Monday, 30 March 2009

Get wired up the wonderful Wire

Tonight (Monday, March 30) the BBC will do something quite unprecedented in its long and proud history.

For, if my understanding of the situation is correct, they will be screening a 60-show American drama series from start to finish every single night. It will run on BBC2, after Newsnight, from Monday to Friday and whole swathes of their schedule has been arranged to fit around it.
The show, therefore, must be something pretty special. And trust me, it truly is.

Just by way of a starter, it is Barack Obama’s favourite show on TV, but beyond that, magazines and newspapers from Time and The Chicago Tribune in America to The Guardian and The Independent over here have hailed it as possibly the greatest television show ever made. One reviewer said quite simply that the world is divided into two sets of people – those who have seen this programme and love it and those who simply haven’t yet seen it.

The programme is called The Wire. Never heard of it? Then don’t worry, because large sections of the public haven’t either as it was only previously shown on television in this country on a very obscure satellite channel called FX.
What has catapulted The Wire into our consciousness is a modern-day phenomenon of watching television – via the box set. There was a time when the only way you could watch the next episode in a drama was to wait until the scheduler allowed you to do so, but as people have grown to love top-class, lengthy American dramas such as 24, Lost and the magnificent West Wing, people have been snapping up the box sets at an incredible rate. Then they watch the shows as and when THEY want to.

And this is why I think the Beeb’s scheduling of The Wire to run on consecutive nights to keep up the pace set by box sets is so inspired.
For the record, I would add my own voice to those who would argue that The Wire is quite possibly the greatest TV series ever made and I think you could only really enjoy its multi-layered, multi-faceted, in-depth story lines if you watch them close together as it is a series full of nuances, subtleties and seemingly random moments that only make sense in other, later episodes.

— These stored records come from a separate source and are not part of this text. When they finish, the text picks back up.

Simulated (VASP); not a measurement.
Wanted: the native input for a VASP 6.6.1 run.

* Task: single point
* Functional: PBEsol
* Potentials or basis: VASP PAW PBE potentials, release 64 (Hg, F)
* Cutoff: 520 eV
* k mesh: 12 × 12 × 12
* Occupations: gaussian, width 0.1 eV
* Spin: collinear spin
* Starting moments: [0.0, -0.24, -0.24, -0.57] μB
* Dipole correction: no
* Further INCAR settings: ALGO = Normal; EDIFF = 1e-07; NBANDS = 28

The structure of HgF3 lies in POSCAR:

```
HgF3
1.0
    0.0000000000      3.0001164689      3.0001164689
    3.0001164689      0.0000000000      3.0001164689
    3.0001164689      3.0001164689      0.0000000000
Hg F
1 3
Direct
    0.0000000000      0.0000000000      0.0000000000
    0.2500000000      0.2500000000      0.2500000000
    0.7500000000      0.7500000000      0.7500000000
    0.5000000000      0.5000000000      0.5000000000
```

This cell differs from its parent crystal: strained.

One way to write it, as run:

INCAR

For those who don’t actually know, The Wire is focused on the drugs culture in Baltimore and it looks at it from every conceivable angle. It is a rough, tough and gritty and nothing is black and white, nothing is clean cut and there are no compromises whatsoever to language or to traditional beginning-middle-end storytelling.

OK, tonight's kick off time of 11.20pm is rather late but it's worth it. Get ready to get wired.